I was very interested to see the announcement last week of a project involving 50 affordable rented homes in Dunbar – billed as “Scotland’s first affordable rented homes built without government subsidy”.  The search for new models which can allow affordable homes to be made available with minimal public funding - and ideally with minimal public sector exposure (whether in the form of guarantees or otherwise) – has been a feature of the housing scene in Scotland for some years. The Dunbar project is a great example of what can be achieved, where you have a group of willing partners who are prepared to be flexible, to think creatively, and to take a new step on (relatively) uncharted territory.

I say relatively uncharted, as the key features within this model are immediately recognisable from other initiatives of this kind – the use of an investment lease structure to provide an institutional investor with a long-term reliable income stream (thus releasing relatively low-cost capital finance); the need to access risk finance from a different source to cover the construction phase; engagement of the local authority (in other cases, it would be a housing association) to provide management and maintenance services; and (I would assume, given technical issues regarding the type of tenancy) with a special purpose vehicle acting as the immediate landlord of the residential tenants. It should be noted, incidentally, that the “no-subsidy” element relates only to the 50 mid-market rent units; the 10 units for social rent will be supported by Scottish Government AHSP funding – so that nut remains to be cracked.

The Scottish Futures Trust has applied real energy and drive in taking forward a range of new housing models in recent years - the NHT local authority variant, LAR Housing Trust, the Edinburgh Living LLPs, the Affordable Home Ownership model and various innovative structures for financing of infrastructure – each of them contributing towards the Scottish Government’s ambitious target for affordable housing. Each of these models has provided a different solution to the same fundamental problem - how to provide affordable housing in a challenging public finance environment; and, as a legal adviser working on each of these projects, I can also say that each has come with its own set of technical legal challenges to resolve.

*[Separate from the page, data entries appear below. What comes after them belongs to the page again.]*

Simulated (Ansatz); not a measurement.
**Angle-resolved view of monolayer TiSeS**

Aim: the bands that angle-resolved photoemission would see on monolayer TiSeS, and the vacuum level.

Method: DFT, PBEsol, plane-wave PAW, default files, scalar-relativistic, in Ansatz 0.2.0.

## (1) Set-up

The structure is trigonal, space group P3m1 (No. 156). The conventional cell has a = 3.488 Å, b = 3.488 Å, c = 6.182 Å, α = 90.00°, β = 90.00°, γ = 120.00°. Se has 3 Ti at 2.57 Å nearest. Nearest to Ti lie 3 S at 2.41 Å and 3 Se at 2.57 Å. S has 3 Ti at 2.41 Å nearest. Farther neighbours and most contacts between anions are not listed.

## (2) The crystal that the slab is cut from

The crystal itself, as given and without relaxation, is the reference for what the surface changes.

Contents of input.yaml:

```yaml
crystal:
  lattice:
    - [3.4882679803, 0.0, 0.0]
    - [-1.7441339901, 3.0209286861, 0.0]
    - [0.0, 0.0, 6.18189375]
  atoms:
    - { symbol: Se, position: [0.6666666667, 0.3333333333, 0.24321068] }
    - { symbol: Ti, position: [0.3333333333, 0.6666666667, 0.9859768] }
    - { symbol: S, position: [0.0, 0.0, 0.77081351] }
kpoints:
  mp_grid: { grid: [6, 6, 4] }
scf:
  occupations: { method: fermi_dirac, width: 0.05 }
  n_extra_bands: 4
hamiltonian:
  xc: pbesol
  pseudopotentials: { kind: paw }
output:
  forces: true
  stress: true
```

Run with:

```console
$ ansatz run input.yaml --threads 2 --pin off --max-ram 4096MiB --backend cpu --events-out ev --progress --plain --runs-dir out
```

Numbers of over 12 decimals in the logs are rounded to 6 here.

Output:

But the Dunbar project throws out a challenge to the private sector – given the shared interest in creating balanced and sustainable communities, is it time now for the private sector to apply its own creativity and innovation to explore new ways to facilitate provision of affordable housing in a tight public funding environment ….seeing this not as a burden imposed by planning policies but as an opportunity? If student residences and PRS schemes are now established as sound long-term investment propositions, what are the solutions within the field of affordable rented housing (mid-market, or maybe even social rented housing) which could make them attractive with minimal or nil subsidy? Watch this space!